In the cavern of L’Homme-Mort, situated upon a high plateau of the Lozère, and so thoroughly investigated by MM. Broca and Prunières, animal bones of the present epoch alone have been found; there were neither reindeer, nor even horse, ox, or stag. Moreover, the head of a lance or javelin had been worked with a fragment of hatchet in polished stone. We here, then, find ourselves in the presence of a population much posterior to the quaternary period, and very probably contemporary with that which raised numerous dolmens in the neighbourhood.

Now, the remains of this population betray in a high degree traces of the Cro-Magnon type, modified partly, perhaps, by the action of new conditions of life, but also by ethnological changes. The stature is sensibly diminished; having descended to a mean of 1·62 m. (5 ft. 3·7 in.). The breadth of the upper part of the face is less striking, and the whole head has become almost harmonic. But the dolichocephaly remains; the lines of the skull are almost unaltered, the orbits are always elongated, the nasal orifices narrow, the great majority of the bones of the limbs especially have preserved their very characteristic features. The same grooves are observed in the fibula as at Cro-Magnon; the tibia is platycnemic; in the femur may be observed that extraordinary prominence of the linea aspera which constitutes one of the most curious features of the race; finally, the ulna in every case possesses the sigmoid cavity, the curve so often pointed out as simian. But at the same time we observe a feature as yet foreign to the pure race of Cro-Magnon. The olecranon depression of the humerus is perforated in a number of specimens in as great a proportion as 26, or, perhaps, 33 per cent. This feature, which we find in other fossil races, is of itself a sufficient indication of crossing, and confirms the inferences which we might have drawn from the diminution in height, modifications of the face, etc.

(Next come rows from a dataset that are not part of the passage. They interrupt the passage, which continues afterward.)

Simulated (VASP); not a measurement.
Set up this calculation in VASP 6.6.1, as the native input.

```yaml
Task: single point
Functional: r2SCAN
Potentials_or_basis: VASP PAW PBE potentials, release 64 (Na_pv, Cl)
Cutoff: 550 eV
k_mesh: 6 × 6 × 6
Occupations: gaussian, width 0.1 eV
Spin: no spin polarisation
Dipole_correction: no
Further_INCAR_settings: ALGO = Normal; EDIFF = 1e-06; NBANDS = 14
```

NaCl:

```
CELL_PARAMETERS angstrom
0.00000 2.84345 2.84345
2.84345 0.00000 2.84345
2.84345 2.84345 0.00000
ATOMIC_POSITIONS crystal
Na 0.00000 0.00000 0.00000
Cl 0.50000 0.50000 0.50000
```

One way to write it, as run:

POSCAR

Similar facts are proved by the two skulls, and the group of bones from Géménos, near Marseille, which were saved from destruction by M. Marion.

Thus, both upon the Lozère and in the neighbourhood of Marseille, the Cro-Magnon race appears in the midst of the polished stone period, but with a mixture of characters which indicates the influence of a fresh element. We come upon it in the upper Cévennes and on the shores of the Mediterranean just at the time when its tribes were beginning to blend with those who had introduced among them the first elements of modern civilization. We cannot be surprised that these simple hunters should have been more or less absorbed by a denser population, who possessed domesticated animals and raised dolmens.

XI. It may, however, be said with equal, and even with greater truth, of the Cro-Magnon as of the Canstadt race, that it has not disappeared. It may be traced through intermediate ages, and met with again in certain populations of the present day.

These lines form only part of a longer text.